Descriptor Bypass Mode Writeback/Interrupts - 2.0 English

Versal Adaptive SoC DMA and Bridge Subsystem for PCI Express Product Guide (PG344)

Document ID
PG344
Release Date
2024-06-03
Version
2.0 English

In bypass mode, the user logic has explicit control over status updates to the host, and marker responses back to user logic. Along with each descriptor submitted to the Descriptor Bypass Input Port for a Memory Mapped Engine (H2C and C2H) or H2C Stream DMA engine, there is a CIDX, and sdi field. The CIDX is used to identify which descriptor has completed in any status update (host writeback, marker response, or coalesced interrupt) generated at the completion of the descriptor. If the sdi field of the descriptor is input, then a writeback to the host is generated if the context wbk_en bit is set. An interrupt can also be sent if the sdi bit is set if the context irq_en and irq_arm bits are set.

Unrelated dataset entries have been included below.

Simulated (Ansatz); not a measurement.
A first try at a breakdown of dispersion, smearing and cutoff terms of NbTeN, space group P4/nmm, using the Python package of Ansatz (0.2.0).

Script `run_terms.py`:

If interrupts are enabled, the user logic must monitor the traffic manager output for the irq_arm. After the irq_arm bit is observed for the queue, a descriptor with the sdi bit is sent to the DMA. Once a descriptor with the sdi bit is sent, another irq_arm assertion must be observed before another descriptor with the sdi bit can be sent. If the you set the sdi bit when the arm bit is not properly observed, an interrupt might or might not be sent, and software might hang indefinitely waiting for an interrupt. When interrupts are not enabled, setting the sdi bit has no restriction. However, excessive writeback events can severely reduce the descriptor engine performance and consume write bandwidth to the host.

Descriptor completion is defined to be when the descriptor data transfer has completed and its write data has been acknowledged on AXI4 (H2C bresp for AXI MM, Valid/Ready of ST), or been accepted by the PCIe Controller’s transaction layer for transmission (C2H MM).